Test Output Parsers
Parsers convert raw judge-container output into structured evaluation results that SForge uses for pass rate, scoring, and feedback summaries.
Select a parser with judge.parser in the task JSON:
{
"judge": {
"parser": "structured_json"
}
}SForge currently ships with 3 parsers. Prefer structured_json for new tasks:
| Parser | Output Format | Recommended Use |
|---|---|---|
structured_json | Custom JSON result | New tasks, complex evaluators, tasks that need pass rate / score / summary / metrics |
pytest_v | pytest -v text output | Simple Python unit-test tasks |
score_sum | CASE ... score=... + TOTAL_SCORE ... | Competitive programming and optimization tasks |
Recommended: structured_json
structured_json is the most flexible parser. The evaluation script prints JSON, and SForge reads pass rate, score, summary, per-item details, and metrics from it.
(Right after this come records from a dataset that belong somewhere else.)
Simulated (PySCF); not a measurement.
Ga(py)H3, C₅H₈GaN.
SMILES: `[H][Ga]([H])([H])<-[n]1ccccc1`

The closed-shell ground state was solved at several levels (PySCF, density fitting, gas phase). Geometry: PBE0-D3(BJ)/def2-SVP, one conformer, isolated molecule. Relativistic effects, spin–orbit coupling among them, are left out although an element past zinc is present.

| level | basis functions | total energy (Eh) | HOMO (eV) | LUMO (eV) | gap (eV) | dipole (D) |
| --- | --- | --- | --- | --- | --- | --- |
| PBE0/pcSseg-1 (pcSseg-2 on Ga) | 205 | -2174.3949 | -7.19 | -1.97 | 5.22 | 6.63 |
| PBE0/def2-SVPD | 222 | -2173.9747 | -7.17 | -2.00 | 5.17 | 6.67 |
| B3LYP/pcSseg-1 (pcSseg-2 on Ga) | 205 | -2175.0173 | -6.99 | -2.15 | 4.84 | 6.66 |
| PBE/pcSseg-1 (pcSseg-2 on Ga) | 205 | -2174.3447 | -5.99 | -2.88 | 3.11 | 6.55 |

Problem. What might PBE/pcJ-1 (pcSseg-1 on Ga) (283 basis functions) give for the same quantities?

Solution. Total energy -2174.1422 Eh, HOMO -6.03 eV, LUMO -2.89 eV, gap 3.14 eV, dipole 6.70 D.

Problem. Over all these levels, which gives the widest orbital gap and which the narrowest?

Recommended output schema (all fields are optional, but output at least one of summary, score, or details):
{
"valid": true,
"score": 15.0,
"pass_rate": 0.75,
"summary": "15/20 targets completed",
"details": [
{
"name": "target_1",
"status": "PASSED",
"message": "check passed",
"score": 1.0,
"weight": 1.0
}
],
"metrics": {
"compile_time_seconds": 342
}
}Fields:
| Field | Type | Description |
|---|---|---|
valid | bool | Whether the submission is valid. Invalid submissions can be filtered by valid_then_score. Defaults to true. |
score | number | Continuous score used with score_direction and selection for ranking. |
pass_rate | number | Explicit pass rate, usually from 0.0 to 1.0. If omitted, it can be computed from details. |
summary | string | Human-readable summary shown to the agent. |
details | list | Per-item results. Each item can contain name, status, message, score, and weight. |
metrics | dict | Arbitrary metrics for logging and analysis. |
Use PASSED, FAILED, or ERROR for details[].status.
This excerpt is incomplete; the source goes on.